Strategy before resources

I can't believe how often I have had cause to quote Obama. The main thing he did that I applaud him for is to not throw Iraq, allowing the Iraqis to come up to speed. The Iraqis certainly aren't at US standards - but then neither are the enemy they face. The Iraqis have declined to call on the US to come back into the cities, presumably to prove their own competence. And indeed, there's not the slightest threat of the Iraqi government being toppled by insurgents.

Bravo to the Iraqis and bravo to Obama.

But here is today's words of wisdom:

"What I'm not also gonna do, though, is put the resource question before the strategy question. Until I'm satisfied that we've got the right strategy I'm not gonna be sending some young man or woman over there- beyond what we already have."

That's another one of these implicit assumptions I have had, but never articulated.

Growing up as a kid, indeed, throughout my life, the charities were mainly focussed on throwing money at Africa. Calls for donations were focussed on how we should help the poor starving masses. Who, believe it or not, were perpetually starving, which was of course physically impossible.

So - you have to step back and ask what you're doing here. There's a very limited amount of money available for charity. It needs to be spent wisely. As Obama said - it's important to have the strategy right first.

What's the right strategy for Africa? Obviously having dictators squandering the country's wealth can't be helpful. And implementing communist regimes there isn't going to be helpful either. Obstensibly installing democracy there should solve that problem, as no-one would be so stupid to vote for communism, right? Ok, so I've since modified my strategy a bit, to avoid communism making matters worse. But even before the modification, just the first goal of replacing dictatorships with democracy - unlikely to make anything worse - needed a strategy. BEFORE we started throwing scarce resources to make it happen.

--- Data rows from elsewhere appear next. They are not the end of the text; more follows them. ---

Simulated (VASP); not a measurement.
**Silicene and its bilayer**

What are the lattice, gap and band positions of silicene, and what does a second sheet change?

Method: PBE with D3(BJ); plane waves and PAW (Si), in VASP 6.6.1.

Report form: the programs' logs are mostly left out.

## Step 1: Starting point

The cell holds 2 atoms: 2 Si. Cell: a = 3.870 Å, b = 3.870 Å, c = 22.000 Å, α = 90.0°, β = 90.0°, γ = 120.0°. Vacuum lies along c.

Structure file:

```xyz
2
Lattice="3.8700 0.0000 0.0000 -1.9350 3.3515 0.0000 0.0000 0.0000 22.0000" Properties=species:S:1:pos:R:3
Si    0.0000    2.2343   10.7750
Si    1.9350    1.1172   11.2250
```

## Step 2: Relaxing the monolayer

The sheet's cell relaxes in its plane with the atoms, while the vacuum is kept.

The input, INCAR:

Unfortunately when I was a kid, there was a constant threat of a communist invasion of Europe. In hindsight, with no chance of being proven wrong, it's easy to be an expert and say "it would never happen" or "they would have failed". The first is what Kuwait said prior to being invaded by Iraq. The second is what the French thought about the Maginot line, and what the British thought about German submarines.

If we had started invading African countries to bring them democracy, there was a reasonable chance that that would have triggered off a Hot War with the communists, with Europe being overrun. We needed to instead talk about the inviolability of sovereign states, and concentrate on protecting Europe. Basically defeating the communist ideology was a precursor to fixing the rest of the world.

Also note the importance of resources. It is resources that are used to solve problems and win wars. You need to see what forces have deployed resources against your own strategy, and concentrate on eliminating them first. There is not necessarily one perfect strategy. You may take on the biggest enemy head on, or you may take on some smaller enemies first, to eliminate them from the equation. Note that this applies equally if, as an individual, you are mugged by 3 guys of differing size. There may be multiple winning paths and multiple losing paths and you probably can't guarantee in advance what the various outcomes will be. Of course, you can't guarantee what will happen if you do nothing either. Maybe the thugs will have a change of heart at the last minute, or maybe they will kill you as part of an initiation ceremony. The "do nothing" option isn't very enticing though.

Regardless, that is what all these charities were missing - strategy. They were very good at spending money (who isn't), but not so great at actually making that money produce some long-term effect, such as converting those countries into *exporters* of aid.

So, like Obama, my first port of call in life was to simply elaborate a strategy (basically - convert dictatorships into democracies), and then only fund things that seemed to be achieving that effect. That roughly means - the US et al militaries. But they were already properly funded. I never saw an NGO that was collecting money for the fight against communism (even on Australian campuses). Although I probably wouldn't donate to that anyway, as I don't think it would have had any effect. It wasn't until the Romanian revolution that there was something sensible to donate to. And then another pause until the Iraqi bloggers came online. The Iraqi bloggers weren't for the fight against communism obviously. That was the fight against dictatorship, and against human rights abuses.

So, when we have these debates, in future I will try to ask in advance:

1. What is your goal for the world?
2. What is your strategy for achieving that goal?

And I'll probably simply tear apart the other person's answers to those before promoting my own. One of the big problems is that the other person usually lives in a fantasy world, and will talk in terms of capitalists exploiting the 3rd world slaves every time someone buys a banana (or pair of shoes for that matter) from them. That's why part of my own strategy is to defeat DOGMA, because that is the biggest barrier to progress.

No matter what Galileo was forced to "confess" to the contrary.